Chris Comer was the Director of Science with the Texas Educaiton Agency until she was forced to resign in November of 2007. That happened because she disseminated information about an upcoming talk that would likely be critical of creationism. She was fired because the TEA (hee hee he said …. “tea”) claimed a “neutrality” policy and claimed that Chris had broken the policy. Her reference, via email, to the upcoming talk was an endorsement of … OMG! Evolution! Evolution over Creationism!!!
Yes folks, you read that right. Chis Comer was effectively fired from her job as director of Science of the TEA because she gave the vaguest hint that she supported evolution over creationism. I’m sure you already know that story.
Anyway, she sued, and the court in which she sued ruled against her because that court did not feel that her claim … that the TEA had violated the establishment clause … was valid.
Truthfully, this is a tricky one. The court ruling against her in this case did not mean much regarding church and state or evolution vs. creationism.
Well, Chris Comer has filed an appeal in the US Court of Appeals Fifth Circuit. The appeal was filed on August 6th and asks for …
…review the record de novo and reverse and vacate the district court’s decision. Specifically, it should grant Comer’s motion for summary judgment, and vacate the grant of summary judgment for defendants, as well as the dismissal of plaintiff’s complaint. At a minimum, this Court should vacate the grant of summary judgment to defendants, plus the order dismissing the complaint, and remand for further proceedings.
Here is the original ruling.
Here is the appeal.
You can see a summary of this story here. As soon as I hear more I’ll let you know .
Not knowing anything about the case I wonder why this wasn’t a matter of unfair dismissal rather than a constitutional violation. The establishment clause claims seem rather tenuous.
Creationism should not be taught in public schools because the specific forms of creationism belong to the Abrahamic religions. Furthermore, the only common belief between Abrahamic religions is that there is one god and god created the earth and its plants and animals. Some are young-earth, others are old-earth, and yet others are gap-creationists. So if a form of creationism ideologically neutral to Abrahamic religions were to be taught, you’d find that there’s really nothing to teach. All you can say is “god created the earth and plants and animals” and that’s it – no substance and absolutely no evidence to back up the ridiculous claim.
What Chris was doing was perfectly consistent with her position, endorsing the scientific view which is taught around the world. Punishing her for doing so is religion’s backhanded way of saying “we’re boss”, but I can’t imagine how that might be related to the constitution. Her dismissal was unfair because of the insidious religious agenda which is being plied as a “neutral stance”. How can you possibly be “neutral” in education when science says one thing and religion says numerous contradictory things? The claim to neutrality is nothing but a religious lie. Being neutral, as we can see from the NCSE, means pushing science and not favoring any religions.
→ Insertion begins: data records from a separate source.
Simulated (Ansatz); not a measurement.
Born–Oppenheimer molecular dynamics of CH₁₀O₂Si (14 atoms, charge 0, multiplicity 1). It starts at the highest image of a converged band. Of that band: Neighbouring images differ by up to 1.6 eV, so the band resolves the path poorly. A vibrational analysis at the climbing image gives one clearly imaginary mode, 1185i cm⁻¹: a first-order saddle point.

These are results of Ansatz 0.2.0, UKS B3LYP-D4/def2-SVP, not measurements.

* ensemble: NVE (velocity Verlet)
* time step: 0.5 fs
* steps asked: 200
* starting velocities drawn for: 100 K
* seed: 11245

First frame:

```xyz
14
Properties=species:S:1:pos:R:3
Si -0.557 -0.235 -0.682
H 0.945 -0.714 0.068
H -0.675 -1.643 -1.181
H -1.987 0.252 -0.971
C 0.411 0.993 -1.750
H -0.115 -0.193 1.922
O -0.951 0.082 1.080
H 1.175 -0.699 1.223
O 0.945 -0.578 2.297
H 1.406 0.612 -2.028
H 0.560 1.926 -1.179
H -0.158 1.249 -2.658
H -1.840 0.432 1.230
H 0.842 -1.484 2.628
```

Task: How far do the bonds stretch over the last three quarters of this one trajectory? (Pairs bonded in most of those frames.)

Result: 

I suspect that there are two reasons this is not unfair dismissal. First, she resigned, and she was in one of those jobs where they can tell you to resign and you just have to. Second, Chris is not trying to keep her job with these actions, she’s trying to move ahead with the fight for rational choice, science, etc. etc. and unfair dismissal would be fairly unrelated.
The ruling does, however, underscore the need for care in appointing judges. Whether or not the stance that creationism is a protected worldview is a religious issue depends an awful lot on where you stand to view religion.
I’m afraid that the preponderance of case law makes it clear that creationism is a protected view. Ironically, that is how we keep it out of the classroom. As religion, that dog will hunt. But it is OK to say “no dogs allowed” in the public school.
I know courts in the UK recognise “constructive dismissal” wehre someone’s working life is made so unpleasant, or they are made feel so unwelcome, that they are forced to resign.
This seems to be a case of constructive dismissal if every I saw one.
Toby: Right. Or, just a case of living in Texas…
Even if Chris Comer violated a policy (not clear in this case), forwarding an otherwise uncontroversial email as she did was at most a ‘verbal reprimand’ offense. But Texas is run by Gov Perry for batshit crazy dominionists. The unwritten policy was not to ruffle the feathers of Christian extremist friends of Texas’ closeted governor.